Two San Francisco peace activists have filed suit over “no-fly” lists that have snagged thousands of air travelers nationwide, the San Francisco Chronicle reports. The suit asks to require the Bush administration to disclose how many names are on the lists, how names are added and removed and how often they have been used to identify the wrong person. The American Civil Liberties Union said it sought the same information last December under the Freedom of Information Act, but the FBI replied that it had no such documents and the Transportation Security Administration never replied.
The case was filed by Rebecca Gordon and Jan Adams, who help publish the anti-war newspaper War Times. They were detained briefly at San Francisco International Airport last August when their names showed up on a no-fly list at the American Trans Air counter. They were allowed to board their flight to Boston when officers didn’t find their names on an “FBI list,” according to police reports, but their bags were subjected to additional searches.

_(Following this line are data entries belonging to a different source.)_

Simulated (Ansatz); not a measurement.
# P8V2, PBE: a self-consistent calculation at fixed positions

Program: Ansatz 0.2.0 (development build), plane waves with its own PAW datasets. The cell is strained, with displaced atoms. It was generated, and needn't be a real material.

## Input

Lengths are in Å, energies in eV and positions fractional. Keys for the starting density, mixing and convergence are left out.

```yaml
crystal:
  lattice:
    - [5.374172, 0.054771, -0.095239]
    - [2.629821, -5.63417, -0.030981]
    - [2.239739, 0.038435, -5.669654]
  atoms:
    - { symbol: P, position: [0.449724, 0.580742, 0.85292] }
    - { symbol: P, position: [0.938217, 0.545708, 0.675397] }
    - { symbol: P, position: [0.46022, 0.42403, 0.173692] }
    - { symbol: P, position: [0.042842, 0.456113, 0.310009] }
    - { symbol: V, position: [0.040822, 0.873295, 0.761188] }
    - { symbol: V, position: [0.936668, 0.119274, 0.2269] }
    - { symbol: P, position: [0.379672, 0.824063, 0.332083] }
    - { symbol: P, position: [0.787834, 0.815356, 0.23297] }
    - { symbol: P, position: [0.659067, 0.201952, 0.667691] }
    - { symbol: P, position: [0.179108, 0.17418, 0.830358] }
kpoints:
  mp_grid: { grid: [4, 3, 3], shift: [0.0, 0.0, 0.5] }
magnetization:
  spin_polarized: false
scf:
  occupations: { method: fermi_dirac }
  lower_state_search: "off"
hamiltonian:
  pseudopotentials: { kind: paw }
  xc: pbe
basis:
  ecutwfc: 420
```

The government has provided little information about the data it has supplied to airlines since the Sept. 11, 2001, terrorist attacks. Heather Rosenker, spokeswoman for the U.S. Transportation Security Administration, denied that anyone was on the government “watch lists” because of political affiliation or beliefs. She acknowledged technical problems with computer links between airline databases and two lists compiled by her agency: the “no-fly” list of suspected terrorists and a list of “selectees,” deemed less of a threat, who are subjected to added searches of their persons or luggage.